Unlike the regular yer, or "hard sign" in Russian, the separation performed by the soft sign is only partial, meaning that it changes the sound of both the letters before and after it. This is why in Russian it is more orthographically correct to write подъезд (pod'yezd), the porch, than подьезд (podjyezd), where the д would be pronounced as [dje].
Among Slavic languages, soft sign has the most limited use in Bulgarian: since 1945, the only possible position is one between consonants and 'o' (for example, in names Жельо, Кръстьо, Гьончо etc.).
The Cyrillic variant of the Serbo-Croatian language (Vukovica) has had no soft sign since mid-19th century: palatalization is represented by special consonant letters instead of this sign (some of these letters, such as Њ or Љ, were designed as ligatures with the soft sign). The modern Macedonian writing system, created in 1944 and based on the Serbo-Croatian variant, has had no soft sign from the very beginning.

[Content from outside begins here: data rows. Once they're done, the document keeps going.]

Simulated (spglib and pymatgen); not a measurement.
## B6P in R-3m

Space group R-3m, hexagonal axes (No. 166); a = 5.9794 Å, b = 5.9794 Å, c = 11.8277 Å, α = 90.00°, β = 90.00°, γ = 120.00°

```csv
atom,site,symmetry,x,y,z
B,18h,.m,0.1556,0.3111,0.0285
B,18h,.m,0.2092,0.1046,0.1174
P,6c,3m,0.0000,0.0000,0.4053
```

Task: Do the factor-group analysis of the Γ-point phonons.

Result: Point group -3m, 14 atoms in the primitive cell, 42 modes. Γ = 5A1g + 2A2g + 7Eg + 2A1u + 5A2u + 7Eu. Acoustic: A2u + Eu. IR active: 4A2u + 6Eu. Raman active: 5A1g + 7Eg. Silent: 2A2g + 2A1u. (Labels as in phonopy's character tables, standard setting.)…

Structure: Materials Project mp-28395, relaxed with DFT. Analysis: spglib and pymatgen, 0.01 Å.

No words start with it, and under normal orthographic rules it has no uppercase form. However, Cyrillic type fonts do normally provide an uppercase form for setting type in all caps, or for using it as element of various serial numbers (like series of Soviet banknotes) and indices (for example, there existed model of old Russian steam locomotives marked "Ь").
In the romanization of Cyrillic words, soft signs are typically replaced with the prime symbol (or, alternatively, apostrophe) or just ignored (especially in the final position: Тверь=Tver, Обь=Ob etc.).